Farewell to the Chief.

Barack Obama took to the stage in Chicago to bid us farewell.  He was following a tradition begun by George Washington whom he quoted.  Employing his unique oratorical skill, his message contained both an expected list of accomplishments, a sober discussion of the “state of our democracy” and a reaffirmation of his faith in the future.  “Yes we can.”  His words, and of course his style, stood in sharp relief against his successor’s coarse news event the following day.  So much has changed since the president began his term eight years ago.  A just released essay by Pew Research’s President Michael Dimok reviews and puts some statistical meat on the bones of what’s happened.  Some of those changes reflect the advance of technology (for example neither the iPhone or iPad existed when Obama started campaigning); some are products of a hardening partisan divide.

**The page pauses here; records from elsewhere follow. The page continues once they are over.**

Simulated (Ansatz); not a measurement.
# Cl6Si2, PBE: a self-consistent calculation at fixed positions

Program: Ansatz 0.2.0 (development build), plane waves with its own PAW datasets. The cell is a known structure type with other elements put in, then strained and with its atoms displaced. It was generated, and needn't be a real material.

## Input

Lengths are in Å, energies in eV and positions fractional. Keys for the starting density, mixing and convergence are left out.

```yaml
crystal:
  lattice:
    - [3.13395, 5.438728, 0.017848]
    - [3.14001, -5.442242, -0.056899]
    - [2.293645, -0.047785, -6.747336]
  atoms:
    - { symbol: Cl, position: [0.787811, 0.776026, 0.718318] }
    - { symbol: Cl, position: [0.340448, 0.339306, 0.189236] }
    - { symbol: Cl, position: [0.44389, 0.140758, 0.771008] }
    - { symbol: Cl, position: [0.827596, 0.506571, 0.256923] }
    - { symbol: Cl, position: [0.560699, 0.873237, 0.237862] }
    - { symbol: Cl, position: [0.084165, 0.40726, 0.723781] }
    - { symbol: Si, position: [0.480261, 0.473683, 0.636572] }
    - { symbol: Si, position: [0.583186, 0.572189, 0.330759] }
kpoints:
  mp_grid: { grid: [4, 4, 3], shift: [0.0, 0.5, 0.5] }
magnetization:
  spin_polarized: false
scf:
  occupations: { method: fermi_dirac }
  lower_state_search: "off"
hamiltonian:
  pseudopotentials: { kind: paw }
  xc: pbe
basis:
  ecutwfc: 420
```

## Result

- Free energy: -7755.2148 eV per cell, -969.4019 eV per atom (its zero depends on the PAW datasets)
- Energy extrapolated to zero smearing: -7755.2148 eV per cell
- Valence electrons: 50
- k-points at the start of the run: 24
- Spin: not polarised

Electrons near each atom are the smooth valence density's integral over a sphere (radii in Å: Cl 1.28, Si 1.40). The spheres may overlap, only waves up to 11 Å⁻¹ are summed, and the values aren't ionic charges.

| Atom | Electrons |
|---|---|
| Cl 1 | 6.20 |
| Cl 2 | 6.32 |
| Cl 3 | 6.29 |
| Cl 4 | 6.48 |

Obama hasn’t lost his hope, but is clear headed about where we stand and the challenges that lie ahead.  Some of them come directly from the ideological shifts that Dimok details, and also from the fact that we have yet to adjust to the social and economic impact of technology and wide scale automation.  A clear majority, 60%, of Americans expect that in the years to come robots and computers will be carry out much of the work now done by humans.  Obama underscored this saying, “…the next wave of economic dislocation won’t come from overseas.  It will come from the relentless pace of automation that makes many good, middle-class jobs obsolete.”  Of course, this isn’t something happening in the distant future.  A recent NY Times article noted, “A century ago New York Harbor employed 40,000 longshoremen, who unloaded ships with hook and sling and brawn [think On the Waterfront].  Today, the entire workforce is just under 3,400 longshoremen, many perched behind the controls of cranes and straddle carriers.”  While obviously not happening all at once, the current workforce is less than 10% of what it was, a loss of 36,000 jobs just in one location.

Obama said this will require “a change in the social compact.”  Undoubtedly so, but instead of moving in that direction many people, encouraged by self-serving – and I believe irresponsible – politicians, are in denial.  Donald Trump’s promises to bring back manufacturing and touting his pre-inauguration successes completely bypasses the fact that, even if restored or maintained, those plants will employ far fewer workers than was once the case.  The longshoremen story is not an outlier but a reflection of what’s happening all over.  Just look at how technology has automated our own lives.  The computer on which I am typing and through which I receive my daily digital “newspapers” is a manifestation of that reality.  Welcome to my paperless life.  It’s been over twenty years since I employed a secretary.  I opt for self-check wherever it’s offered, pump my own gas, use an ATM to withdraw cash and my mobile phone to make deposits.  Like many of you, I purchase more books and goods on Amazon than from all the retailers in my area combined.  Sure Amazon employs a lot of people in their fulfillment centers but far fewer than might have been the case even a decade ago. It’s a trend that will continue.  Very soon a drone rather than a UPS driver will likely deliver to my doorstep.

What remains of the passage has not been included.